A MONTH into York's late-night shopping experiment, and the results are discouraging. Retailers have reported slow trade on Thursday evenings. Some city shoppers do not know stores stay open until 8pm once a week, as our random survey discovered.

This is worrying. York needs late-night shopping if it is to match both the major cosmopolitan centres of northern England and the European cities which compete for mini-break tourism.

So why is it not working? The answer is simple: York's retailers have failed to throw their full support behind the initiative.

We congratulate those traders who have backed the idea. But too many have not, preferring not to invest in extra opening hours until the more forward-thinking store managers have made it a success.

This wait-and-see approach could prove fatal to the entire exercise. Everyone needs to pull together if we are to bring about a significant change in York's cultural life.

Some will argue that people are not responding because they have all the late-night outlets they need. They can shop around the clock in the retail parks or online.

But that is to miss the point. Today shopping is a leisure and tourism activity. For many people, it is about the experience.

Unfortunately, too few people know about York's late-night shopping experience, and those who do have found it altogether lacklustre.

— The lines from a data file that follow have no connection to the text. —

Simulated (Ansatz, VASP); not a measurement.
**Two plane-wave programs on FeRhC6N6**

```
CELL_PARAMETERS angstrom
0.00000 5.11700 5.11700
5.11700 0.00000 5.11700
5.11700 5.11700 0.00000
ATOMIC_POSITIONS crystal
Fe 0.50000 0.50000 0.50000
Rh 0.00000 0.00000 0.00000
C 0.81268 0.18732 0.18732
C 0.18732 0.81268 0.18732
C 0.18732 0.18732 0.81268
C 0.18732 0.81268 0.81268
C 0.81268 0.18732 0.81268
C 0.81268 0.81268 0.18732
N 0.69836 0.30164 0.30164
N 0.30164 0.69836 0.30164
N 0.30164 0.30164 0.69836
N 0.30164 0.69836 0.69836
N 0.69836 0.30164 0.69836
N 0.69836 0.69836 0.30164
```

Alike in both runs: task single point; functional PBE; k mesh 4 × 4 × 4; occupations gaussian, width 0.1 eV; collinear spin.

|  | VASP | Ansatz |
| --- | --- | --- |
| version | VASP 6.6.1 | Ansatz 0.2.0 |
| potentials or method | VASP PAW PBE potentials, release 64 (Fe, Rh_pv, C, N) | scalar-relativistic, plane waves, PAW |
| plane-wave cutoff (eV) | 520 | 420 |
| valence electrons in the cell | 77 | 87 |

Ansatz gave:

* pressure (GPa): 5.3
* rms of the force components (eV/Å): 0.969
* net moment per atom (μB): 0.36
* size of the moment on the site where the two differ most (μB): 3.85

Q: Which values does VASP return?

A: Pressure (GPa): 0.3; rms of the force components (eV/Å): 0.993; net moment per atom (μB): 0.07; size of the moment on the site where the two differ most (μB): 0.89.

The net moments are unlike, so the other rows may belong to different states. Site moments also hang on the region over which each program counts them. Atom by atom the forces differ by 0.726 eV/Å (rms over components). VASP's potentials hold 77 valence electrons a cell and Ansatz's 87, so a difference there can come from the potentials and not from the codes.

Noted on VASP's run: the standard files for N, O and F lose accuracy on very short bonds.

The major players must get together and have a rethink. They need a three-point strategy: first, persuade more retailers to come on board; next, decide how to tell locals and tourists about this great new service; then, crucially, ensure it is a night to remember.

It is all about creating a buzz. Bring on the street entertainment, the late-night discounts, the cross-promotional deals between caf, shop and pub.

If nothing is done, York late-night shopping will suffer an early demise, and a wonderful opportunity will have been lost.